According to a county Board of Supervisors policy, the Malibu Library is unable to stop customers from using computers to view pornography.
By Paula Kashtan / Special to The Malibu Times
After a resident complained last week about a man watching pornography and behaving lewdly in front of a Malibu Library computer, a county library official said librarians by law cannot prevent patrons from watching pornography.
When Malibu resident Leanne Thomas went to the library last week to use the computer to print out her resume, she saw another patron watching explicit content on a library computer. Thomas said the patron appeared to be a homeless man.
She complained to a librarian, but was told nothing could be done. Thomas says she then went to the Malibu Library manager Katharine Schwartz, who told her the man watched pornography at the library regularly. She echoed the first librarian, however, with her denial that anything could be done to stop the man. Thomas also said Schwartz told her “when the library expands and gets bigger, he’ll have more of a private area.”
Schwartz declined to comment for this story, directing questions to the county library office.
“We have an official policy that was established by the Board of Supervisors, developed in accordance with Supreme Court rulings,” Margaret Donnellan Todd, County Librarian, told The Malibu Times Monday. “On adult computers we have a filter for visually explicit sexual material. Users can ask us to remove that filter, which we must do-it’s a Supreme Court ruling.”

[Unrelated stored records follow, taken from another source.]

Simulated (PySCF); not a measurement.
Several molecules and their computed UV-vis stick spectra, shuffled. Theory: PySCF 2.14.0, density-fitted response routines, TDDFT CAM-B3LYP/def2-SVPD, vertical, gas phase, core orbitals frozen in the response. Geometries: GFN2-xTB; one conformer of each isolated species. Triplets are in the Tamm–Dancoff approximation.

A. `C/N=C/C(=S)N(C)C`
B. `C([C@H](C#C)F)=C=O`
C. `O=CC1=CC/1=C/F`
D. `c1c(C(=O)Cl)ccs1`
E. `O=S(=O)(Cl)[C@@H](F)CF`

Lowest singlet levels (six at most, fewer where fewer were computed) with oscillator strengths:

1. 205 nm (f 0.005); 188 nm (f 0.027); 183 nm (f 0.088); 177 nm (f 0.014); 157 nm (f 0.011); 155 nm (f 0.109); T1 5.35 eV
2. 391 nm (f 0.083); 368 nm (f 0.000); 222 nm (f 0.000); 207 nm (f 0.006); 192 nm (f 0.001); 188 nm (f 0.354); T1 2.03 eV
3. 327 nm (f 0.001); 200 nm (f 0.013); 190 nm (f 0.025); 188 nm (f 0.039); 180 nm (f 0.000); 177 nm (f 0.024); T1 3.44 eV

Todd continued, “Porn is just a word. There’s no legal definition of it, and since constitutional lawyers don’t have a clear definition of the word, we don’t ask librarians to try to figure it out.”
Part of what Thomas saw, though, wasn’t acceptable, even by the library’s standards.
“The man was looking at porn, and the man was doing a little dance with his headphones on, and grinding,” Thomas said.
According to Todd, this is a violation of the law and a matter for law enforcement officials.
“Watching porn is very different from performing behaviors. We don’t tolerate that kind of activity in our libraries,” Todd said.
Enforcement in such instances sometimes results in law enforcement officials being called to the library to escort out the violator, while other times a warning from library staff is enough to stop the behavior.
In terms of pornography alone, there is some protection. All computers in the children’s area are filtered for acceptable content, and if parents want their children to have unfiltered access, they must go to the adult section of the library. There is also wireless Internet access at the library, and that is filtered as well. The computers also have privacy screens, which Todd says “aren’t perfect” but do make it difficult to see what’s happening on a computer unless you’re standing right behind it.
Librarians are allowed to ask users to move to a different, less visible computer if they are looking at something provocative or potentially offensive in a public area, but patrons are not bound to cooperate.
“Sometimes they say, ‘I have a right to view this and I’m going to view it.’ And they do have that right,” Todd says. She adds that if library goers are disturbed by what a fellow patron is looking at online, they are free to call law enforcement on their own.
The one exception to this rule is child pornography. If a library employee catches someone looking at what appears to be child porn or receives a complaint that such a thing is going on, they are to immediately call law enforcement.
Thomas said she complained because she was concerned that “children could see it. It was at eye level.”